Doing Power BI the Right Way: 4. Power Query in Dataflows or Power BI Desktop

Part of the the series: Doing Power BI the Right Way (link)

Power BI, more than any other Microsoft product in my recollection, offers more options and choices to architect and deliver a solution. Without compromise, Power BI can effectively be used to do anything from create a simple chart using an Excel spreadsheet, to enterprise reporting and analytics on a Fortune 100’s massive data warehouse. At the end of this post, I will share a comprehensive list of resources and insights from Matthew Roche, a Program Manager on the Power BI Customer Advisory Team (CAT). To tease that series, I’ll start with this quote from Matthews’s blog:

Succeeding with a tool like Power BI is easy – self-service BI tools let more users do more things with data more easily, and can help reduce the reporting burden on IT teams.

Succeeding at scale with a tool like Power BI is not easy. It’s very difficult, not because of the technology, but because of the context in which the technology is used. Organizations adopt self-service BI tools because their existing approaches to working with data are no longer successful – and because the cost and pain of change has become outweighed by the cost and pain of maintaining course.

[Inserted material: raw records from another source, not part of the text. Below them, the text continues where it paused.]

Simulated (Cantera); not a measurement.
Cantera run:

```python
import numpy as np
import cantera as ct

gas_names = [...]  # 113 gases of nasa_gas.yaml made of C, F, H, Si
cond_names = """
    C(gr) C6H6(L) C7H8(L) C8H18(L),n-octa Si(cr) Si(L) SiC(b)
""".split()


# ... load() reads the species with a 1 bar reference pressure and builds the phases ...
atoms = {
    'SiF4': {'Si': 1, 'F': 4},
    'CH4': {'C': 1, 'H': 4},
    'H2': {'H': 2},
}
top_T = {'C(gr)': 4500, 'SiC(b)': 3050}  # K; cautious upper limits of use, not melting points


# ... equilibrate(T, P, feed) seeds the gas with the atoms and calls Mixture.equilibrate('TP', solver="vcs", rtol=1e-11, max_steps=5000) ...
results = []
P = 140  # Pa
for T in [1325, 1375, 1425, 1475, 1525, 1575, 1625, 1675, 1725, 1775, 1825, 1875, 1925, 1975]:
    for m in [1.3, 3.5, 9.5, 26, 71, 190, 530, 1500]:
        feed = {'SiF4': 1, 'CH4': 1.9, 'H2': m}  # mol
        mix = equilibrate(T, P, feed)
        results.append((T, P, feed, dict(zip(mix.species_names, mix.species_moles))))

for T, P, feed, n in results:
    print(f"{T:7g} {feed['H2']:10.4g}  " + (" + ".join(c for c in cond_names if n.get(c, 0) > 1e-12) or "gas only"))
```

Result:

Matthew Roche, Building a data culture – BI Polar (ssbipolar.com)

When should you use dataflows vs regular Power Query? I didn’t jump on the dataflows bandwagon and struggled to adopt them at first. Frankly, Power Query is easier to use. The browser-based dataflows designer is quite impressive but it is not as responsive and convenient as the desktop app, so this is a bit of a trade-off. The power and value of dataflows becomes apparent when the business reaches a certain stage of data culture maturity.

Before we can address the question of whether to use Power BI Dataflows, conventional Power BI queries, or any other approach to source and transform data; we need to briefly review different options for orchestrating a Business Intelligence solution in the Microsoft cloud ecosystem.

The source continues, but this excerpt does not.